[Twisted-Python] App design / Twisted Logging?

Sat Mar 12 23:49:31 EST 2005

> >> -> Do I need a thread for every copy/move operation (large 
> >files via network)?
> >
> >Nope. That's the beauty of twisted code. I've written this 
> >sort of handling
> >multiple packet trains many times. Write a protocol.
> 
> Hm, sounds like using FTP and not shutil.move via system's SMB?
> Or is there already something better in twisted?
> 
> If I'd write my own protocol to wrap shutil.move,
> the operation would be blocking because I don't
> work on file block level and the protocol doesn't make sense.
> I'm not feeling like writing file transfer code on file block level.
> Or do you think it would be worth the hassle?

It is so darned easy to write your own protocols that there's really not
much point in reusing like you are attempting to do. Here's a simple
example:

from twisted.internet.protocol import Protocol, ClientFactory
from sys import stdout
from string import unpack

class FileXferProtocol(Protocol):
    """Handles receiving files. Fire off via the factory."""
    def dataReceived(self, data):
        if not hasattr(self, "filesize"):
            # First block of the file; get the final size
            self.filesize = unpack("!L", data[:4])
            data = data[4:]

        # Receiving blocks of the file
        self.openfile.write(data)
        self.recvdlen += len(data)
        if self.recvdlen == self.filesize:
            self.openfile.close()
            self.transport.loseConnection()
        return

class FileXferFactory(ClientFactory):
    """Creates protocols to receive files"""
    protocol = FileXferProtocol

    def __init__(self, filename):
        self.filename = filename
        self.openfile = file(filename)

if __name__ == '__main__':
    # First, create the factory protocol and initialize it
    f = FileXferFactory("tempfile")
    # Second, connect to a server to get a file (127.0.0.1:9999 in this case)
    reactor.connectTCP("127.0.0.1", 9999, f)
    reactor.run() # Call the reactor

You could get hung up on worrying about blocks and reassembly and whatnot
(and I have done so in the past), but why bother? About the only thing
necessary here is to install some sort of error checking. In the factory
code it might be appropriate to do some error checking (make sure the entire
file was received) and then to call the next piece of code (the file handler).
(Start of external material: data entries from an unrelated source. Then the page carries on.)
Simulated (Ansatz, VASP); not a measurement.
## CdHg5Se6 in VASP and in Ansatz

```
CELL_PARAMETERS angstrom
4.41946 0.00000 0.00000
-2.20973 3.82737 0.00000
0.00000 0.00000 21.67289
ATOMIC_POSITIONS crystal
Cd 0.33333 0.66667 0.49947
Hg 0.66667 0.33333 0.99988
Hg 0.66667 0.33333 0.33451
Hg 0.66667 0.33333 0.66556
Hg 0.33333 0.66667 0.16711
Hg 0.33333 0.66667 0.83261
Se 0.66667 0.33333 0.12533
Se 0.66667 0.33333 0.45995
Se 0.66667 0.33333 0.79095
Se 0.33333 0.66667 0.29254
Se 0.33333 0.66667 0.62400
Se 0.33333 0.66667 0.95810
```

On the server side, simply read some bytes and shovel it onto the port. It
would look something like this:

class fileXferSend(Protocol):
    """Sends files"""
    def connectionMade(self):
        # The factory already set this up with a file to send
        self.openfile = open(self.filename)
        # Somewhat braindead code because the standard object won't give length
        self.openfile.seek(0,2)
        self.length = self.openfile.tell()
        # Start over
        self.openfile.seek(0, 0)
        block = self.openfile.read(500) # Prime the system
        self.transport.write(pack("!L", self.length) + block)
        reactor.callLater(0, self.sendBlocks)
    def sendBlocks(self):
        # Keep sending out blocks of the file until it is done
        block = self.openfile.read(1000)
        if len(block): # Keep repeating as long as there is data
            self.transport.write(block)
            reactor.callLater(0, self.sendBlocks)
        else:
            self.openfile.close()
        return

This works very easily because TCP already handles packet assembly and
ordering and checksums on all the blocks. So all you have to do is shovel
the data across the network. At least theoretically, you don't even have to
keep track of file length. Also, you could alternatively simply prepend a
byte at the beginning of the file. The byte could be say "C" for a
continuation or "E" for "eof of file". The code would work almost the
same. Or you could be very careful about monitoring the error codes that
come out of connectionLost to be sure whether it was a "normal" session
close from the host or a dropped session (error), and don't bother
implementing ANY sort of "find the end of the file" stuff.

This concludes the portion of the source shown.